Following up on
this blog post, and the oral adaptation of it I gave as a talk at the Cambridge Semantic Web Gathering on 12 August 2008 at MIT, here are some bits from my speaking notes about the shortcomings of various current Semantic Web pieces as solutions to the problem of doing for graphs of data what VisiCalc did for columns of numbers. This is a discussion among practitioners, so don't feel bad if you don't have any idea what I'm talking about here.
RDF
Ingenious data decomposition idea, but:
- too low-level; the assembly language of data, where we need Java or Ruby
- "resource" is not the issue; there's no such thing as "metadata", it's all data; "meta" is a perspective
- lists need to be effortless, not painful and obscure
- nodes need to be represented, not just implied; they need types and literals in a more pervasive, integrated way
SPARQL (and Freebase's MQL)
These are just appeasement:
- old query paradigm: fishing in dark water with superstitiously tied lures; only works well in carefully stocked lakes
- we don't ask questions by defining answer shapes and then hoping they're dredged up whole
Linked Data
Noble attempt to ground the abstract, but:
- URI dereferencing/namespace/open-world issues focus too much technical attention on cross-source cases where the human issues dwarf the technical ones anyway
- FOAF query over the people in this room? forget it.

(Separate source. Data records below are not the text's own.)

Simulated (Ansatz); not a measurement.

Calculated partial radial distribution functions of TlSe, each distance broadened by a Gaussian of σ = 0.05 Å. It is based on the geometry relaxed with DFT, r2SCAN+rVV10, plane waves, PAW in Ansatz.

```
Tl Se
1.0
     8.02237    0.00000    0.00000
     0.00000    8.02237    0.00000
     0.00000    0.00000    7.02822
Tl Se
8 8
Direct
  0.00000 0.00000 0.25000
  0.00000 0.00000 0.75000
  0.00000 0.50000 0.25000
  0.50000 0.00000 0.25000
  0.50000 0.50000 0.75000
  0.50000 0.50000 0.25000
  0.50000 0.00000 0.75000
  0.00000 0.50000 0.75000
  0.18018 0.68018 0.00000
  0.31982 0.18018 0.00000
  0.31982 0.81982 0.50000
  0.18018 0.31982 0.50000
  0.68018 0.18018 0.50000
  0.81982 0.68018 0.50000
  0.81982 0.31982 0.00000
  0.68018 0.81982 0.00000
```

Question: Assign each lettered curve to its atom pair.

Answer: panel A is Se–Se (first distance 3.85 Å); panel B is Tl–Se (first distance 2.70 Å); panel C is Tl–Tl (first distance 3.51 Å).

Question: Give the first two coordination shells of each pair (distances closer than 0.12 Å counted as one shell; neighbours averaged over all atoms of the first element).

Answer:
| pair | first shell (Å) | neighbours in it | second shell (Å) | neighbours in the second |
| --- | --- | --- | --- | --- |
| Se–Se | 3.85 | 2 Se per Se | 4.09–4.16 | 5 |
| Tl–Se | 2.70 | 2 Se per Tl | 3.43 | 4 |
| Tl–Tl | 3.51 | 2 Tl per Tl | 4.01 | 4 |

- link asymmetry doesn't scale
- identity doesn't scale
- generating RDF from non-graph sources: more appeasement, right where the win from actually converting could be biggest!
Giant Global Graph
Hugely motivating and powerful idea, worthy of a superhero (Graphius!), but:
- giant and global parts are too hard, and starting global makes every problem harder
- local projects become unmanageable in global context (Cyc, Freebase data-modeling lists...)
And my thus my plea, again. Forget "semantic" and "web", let's fix the database tech first:
- node/arc data-model, path-based exploratory query-model
- data-graph applications built easily on top of this common model; building them has to be easy, because if it's hard, they'll be bad
- given good database tech, good web data-publishing tech will be trivial!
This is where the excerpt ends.